Android Nougat: All you need to know
Android Nougat is here and it’s a thing of beauty. It may not have the same dramatic visual overhaul we were first treated to in Android Lollipop two versions ago, but Nougat provides a lot of major improvements and refinements over Marshmallow, along with quite a few nice new usability changes. With that in mind, join us as we run through all the major Android 7.0 features.
While some of us may have seen large parts of Nougat already, we’ll be approaching this Android 7.0 review from the perspective of a new user – someone who hasn’t “seen it all before”.
Nougat in brief
The general feel of Android has become increasingly stable since Lollipop, with less feature flip flopping, fewer performance issues and a greater focus on polish. Nougat is all about extending functionality, improving pre-existing features and further expanding what’s possible in stock Android.
Marshmallow largely maintained the overall look of Lollipop but baked in some big new features like Doze Mode, the fingerprint API and granular permissions. One year on and Nougat follows suit, maintaining the home screen and app drawer design of Marshmallow, but digging even deeper, laying the fundamental groundwork for what is yet to come.
There are some new visual features to be sure, with a redesigned Settings menu and notifications area. But there’s also a lot more enhanced functionality and exciting background stuff going on in Nougat than you see on the surface.
This section will be devoted almost entirely to Nougat’s multi-tasking and split screen functionality. These are arguably the biggest ticket items in Nougat and the ones that will rightfully garner the most attention – and likely cause the most confusion. That’s because as good as Google’s implementation of multi-window mode and other multi-tasking features in Nougat are, they are a little complicated and bound to leave more than a few people behind.
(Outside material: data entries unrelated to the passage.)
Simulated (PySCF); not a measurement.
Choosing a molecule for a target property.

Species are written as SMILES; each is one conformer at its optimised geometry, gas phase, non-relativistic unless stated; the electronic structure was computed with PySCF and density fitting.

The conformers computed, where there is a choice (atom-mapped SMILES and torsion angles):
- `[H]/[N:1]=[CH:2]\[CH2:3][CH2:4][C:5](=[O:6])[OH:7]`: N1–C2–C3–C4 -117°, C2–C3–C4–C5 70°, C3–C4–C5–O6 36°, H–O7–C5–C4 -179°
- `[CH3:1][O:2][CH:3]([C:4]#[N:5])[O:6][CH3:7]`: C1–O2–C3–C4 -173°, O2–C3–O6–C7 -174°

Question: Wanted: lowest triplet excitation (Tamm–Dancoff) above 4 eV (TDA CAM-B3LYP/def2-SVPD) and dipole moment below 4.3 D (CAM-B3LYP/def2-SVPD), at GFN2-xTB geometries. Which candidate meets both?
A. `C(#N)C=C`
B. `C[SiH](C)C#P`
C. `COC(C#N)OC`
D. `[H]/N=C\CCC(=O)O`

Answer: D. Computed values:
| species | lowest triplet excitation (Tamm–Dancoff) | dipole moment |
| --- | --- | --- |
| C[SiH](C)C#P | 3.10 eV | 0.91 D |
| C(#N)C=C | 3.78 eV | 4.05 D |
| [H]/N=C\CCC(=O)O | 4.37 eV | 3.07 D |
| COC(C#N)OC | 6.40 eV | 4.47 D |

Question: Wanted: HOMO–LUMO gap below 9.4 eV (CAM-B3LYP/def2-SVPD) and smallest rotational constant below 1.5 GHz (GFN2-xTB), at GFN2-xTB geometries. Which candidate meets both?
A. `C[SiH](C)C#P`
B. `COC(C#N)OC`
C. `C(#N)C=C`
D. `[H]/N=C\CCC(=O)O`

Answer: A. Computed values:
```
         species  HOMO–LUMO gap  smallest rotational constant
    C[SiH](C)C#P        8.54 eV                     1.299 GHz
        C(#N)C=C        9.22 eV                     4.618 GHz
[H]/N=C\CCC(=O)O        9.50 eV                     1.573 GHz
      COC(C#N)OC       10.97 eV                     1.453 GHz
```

Google’s new Instant Apps feature debuts in Android 7.0 and while it hasn’t gotten as much press as it should, it really is an exciting new addition to Android. In fact, we would go as far as to call it the biggest change to app stores since Apple first introduced its on-device app portal all those years ago.
In a nutshell, Instant Apps lets Android users begin using an app in the Google Play store instantly. You don’t have to buy it — heck, you don’t even have to download it. Simply open the app’s store page and you can begin testing it immediately to see if it’s something you might be interested in downloading.
This is a killer feature that really is a game-changer for users.
Multi-window App Support
Samsung’s Galaxy Note smartphones have had this feature for quite some time, as have a few other Android phones. Now, all handsets can take full advantage of huge displays that have become increasingly popular over the years.
With Android 7.0 Nougat, Google has added the ability for users to open two apps side by side on the screen. That means you can watch YouTube videos while you respond to emails, read a webpage on half the screen while Facebook is updating on the other half, and so on.
Google’s new “Doze” feature debuted in Android 6.0 Marshmallow, but the company is kicking its power-saving features up a notch in Android 7.0.
The original feature puts a smartphone or tablet in a dormant state when it’s not being used, but Android Nougat’s new “Doze on the Go”feature takes things a step further. Now, users will enjoy Doze’s battery-saving features even while the phone is in motion, anytime the display is off.
Also new in Android Nougat is Project Svelte, which stops apps from waking up each time a device’s network connection status changes.
Last but certainly not least is Daydream. Google saw all these different companies building separate virtual reality platforms, while likely leads to incompatibilities and can potentially hurt the VR market in the long run. In an effort to unify the mobile VR experience, Google has created the Daydream hardware and software platform for virtual reality.
This way vendors like Samsung, LG and others don’t each have to build their own VR platform or partner with different third parties. And for developers, it potentially means they can build one VR app or experience that will work across all Android devices.
Background System Updates
This new feature isn’t the only best edition you’ll find in Android 7.0 Nougat, but it truly is nothing short of a game-changer.
With Android Nougat, operating system updates will happen in the background, just like they do in Google’s Chrome OS. The system will download OTA updates in the background over Wi-Fi and install them as a separate system image on a device’s storage. Then the next time the device reboots, it’ll boot to the newly updated image. Voila!
Here’s a quick note from Google’s documentation on the feature:
Android N also adds some important new features to help keep users safer and more secure. Inspired by how Chromebooks apply updates, we’re introducing seamless updates, so that new Android devices built on N can install system updates in the background. This means that the next time a user powers up their device, new devices can automatically and seamlessly switch into the new updated system image.
WHEN WILL I GET THE ANDROID NOUGAT UPDATE?
Google has announced that it’d release its update on August 22, 2016. While many devices have received the update, some of the others might get it within the course of time.